SOUTH AFRICA – Brewer SABMiller has extended the deadline for rival Anheuser-Busch InBev to make a formal $100bn-plus takeover offer by a further week in order to finalise shareholder support for the deal.
The two companies said in a joint statement on Wednesday that London’s Panel on Takeovers and Mergers had granted SABMiller’s request to push back the deadline to 5pm on Wednesday, November 11.
The panel has already granted a series of extensions since AB InBev and SABMiller said they had reached a preliminary agreement on a takeover on October 13.
Since then, AB InBev has completed a due diligence review of its target, reconfirmed the terms of its proposed offer and negotiated facilities to fund a takeover at short notice.
The two companies said on Wednesday that they had made good progress in agreeing terms and AB InBev had entered into the funding facilities, but still needed a further week to finalise discussions and satisfy preconditions.
Last week chief financial officer Felipe Dutra said the extension was needed for lawyers to finalise documents related to shareholder support for the deal.

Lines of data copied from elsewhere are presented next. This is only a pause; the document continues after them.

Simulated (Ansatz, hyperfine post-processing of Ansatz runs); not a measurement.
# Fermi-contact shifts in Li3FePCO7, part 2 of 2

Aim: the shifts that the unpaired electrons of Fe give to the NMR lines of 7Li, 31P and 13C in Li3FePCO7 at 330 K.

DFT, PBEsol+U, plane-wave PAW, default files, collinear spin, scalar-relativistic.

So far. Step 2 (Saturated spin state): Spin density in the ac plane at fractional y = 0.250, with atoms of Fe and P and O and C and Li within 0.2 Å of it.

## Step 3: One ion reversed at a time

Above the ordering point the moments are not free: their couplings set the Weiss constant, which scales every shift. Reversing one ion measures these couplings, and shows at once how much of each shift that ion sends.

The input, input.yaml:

AB InBev is offering £44 per SABMiller share, along with a discounted alternative mostly of shares and designed for SABMiller’s two largest shareholders, cigarette-maker Altria and BevCo, the vehicle of Colombia’s Santo Domingo family, which together own 40.5% of the target company.
The takeover — currently worth $107bn (about R1.47-trillion) — would create a brewing colossus making about a third of all beer drunk. It would be the largest takeover of a British-based company and the fourth-biggest overall in corporate history.